Subject: Re: RAIDFrame and NetBSD/sparc booting issues
To: NetBSD/sparc Discussion List <port-sparc@NetBSD.ORG>
From: Greg Oster <oster@cs.usask.ca>
List: port-sparc
Date: 08/12/2003 16:17:48
"Greg A. Woods" writes:
> [ On Tuesday, August 12, 2003 at 08:55:03 (-0600), Greg Oster wrote: ]
> > Subject: Re: RAIDFrame and NetBSD/sparc booting issues 
> >
> > How does it identify "components on other disks"?  Simply by serial 
> > number?  That still requires putting a label in each component, which 
> > is something I'd like to move away from.
> 
> What do you mean by "label" in the above?

"component label".

> Don't you need some kind of label, with a serial number in it, to
> identify each component should they move about in the hardware
> attachment namespace?

Yes.  And that component label can live either in the component or in 
a metadata area (assuming people don't change partition labels..)
 
> As soon as you divorce the component labels from the disk slices which
> are the actual components and you try to keep all the configuration
> information for a raid set in just one additional slice on each physical
> device where the component slices live then I think you end up with
> RAIDframe having to know about how slices are assigned to physical
> devices in order that it can know which components to record in each
> label slice. 

That would be correct.  A slightly different set of deck chairs to 
shuffle :)

> As-is, IIUC, RAIDframe just sees component devices as
> chunks of disk of a certain size and for all it really cares all the
> components of any RAID set could be all on the same physical volume.

Right.

> However as-is with one component label in each component slice the
> separation of components onto separate physical devices means that those
> components can move about in the device namespace and so long as they
> can all (or enough of them can) be found then the RAID set can be
> re-configured and used.  

Right.

> (I haven't looked at exactly how RAIDframe
> scans for components during its auto-detect and auto-config procedure,
> but I assume it just iterates across all disks and looks for all "RAID"
> slices in their partition tables 

Yes.

> but that it doesn't really learn how
> the comonent names it used intially are related to the physical disks.)

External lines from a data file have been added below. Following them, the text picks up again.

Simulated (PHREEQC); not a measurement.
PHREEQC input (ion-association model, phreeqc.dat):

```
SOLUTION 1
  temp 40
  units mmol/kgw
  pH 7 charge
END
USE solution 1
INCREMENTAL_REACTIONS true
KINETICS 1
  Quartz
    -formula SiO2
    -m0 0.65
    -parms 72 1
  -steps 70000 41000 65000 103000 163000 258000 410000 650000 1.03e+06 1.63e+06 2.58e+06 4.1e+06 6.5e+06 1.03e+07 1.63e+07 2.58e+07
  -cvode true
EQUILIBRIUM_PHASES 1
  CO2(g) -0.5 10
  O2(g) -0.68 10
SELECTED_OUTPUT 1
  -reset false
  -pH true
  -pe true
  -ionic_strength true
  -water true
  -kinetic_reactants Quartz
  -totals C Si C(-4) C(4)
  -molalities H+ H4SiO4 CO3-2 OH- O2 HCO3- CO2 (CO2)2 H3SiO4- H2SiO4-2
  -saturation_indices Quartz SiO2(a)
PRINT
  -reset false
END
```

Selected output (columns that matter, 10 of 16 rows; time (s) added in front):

When it's doing autoconfig, it doesn't really care what the component 
name is.  It saves that information so that it can figure out what 
component the user is talking about, but that's about it.
 
> I would suggest that you really don't ever want to have to make any
> assumptions about device node file naming conventions and their
> relationships to physical devices; and you really shouldn't even try to
> make any assumptions about device major & minor number allocation and
> their relation to physical devices.  I think keeping things as they are
> with one component label per component really is the safest possible way
> of doing things in a platform and hardware independent manner.
> 
> > This still makes it hard to "merge" an existing FFS (or whatever) 
> > partition into a RAID 1 set.
> 
> I don't think it would be hard at all and that's the very least of my
> worries.  In any kind of serious system it's downright trivial to do
> since that last filesystem won't be the only other storage on the whole
> system (just copy the data over to some other storage, re-size the
> partitions, and re-newfs the mirrored filesystem via the RAID-1
> partition, then copy the data back.

And we can do that now! :)
 
> Even in the case of something like a router or gateway box it's still
> trivial to do if you're doing it during the initial install since that
> "last" partition will usually be for data and/or applications that's not
> yet present and thus there should be room on the root filesystem to
> squirrel away a copy of whatever directory structure the install laid
> down.
> 
> Sysinst could also be taught to always leave a spare track at the end of
> the disk too....
> 
> There are several other ways to do this kind of thing too by
> manipulating the existing filesystem.  In theory only if the last
> partition was too full to give up the 64 sectors (or whatever) for the
> component label are you stuck with no way to turn an existing system in
> to a RAID-1 mirrored system.  A tool that could do this would even allow
> for converting a root disk into one with one RAID-1 per filesystem.
> 
> 
> I'm assuming of course that one would use only one RAID-1 logical volume
> per pair of disks.  I haven't seen any convincing argument for using
> multiple logical volumes with one per filesystem and yet I see several
> theoretical and at least two major practical reasons to keep things
> simple and only use one LV in this scenario.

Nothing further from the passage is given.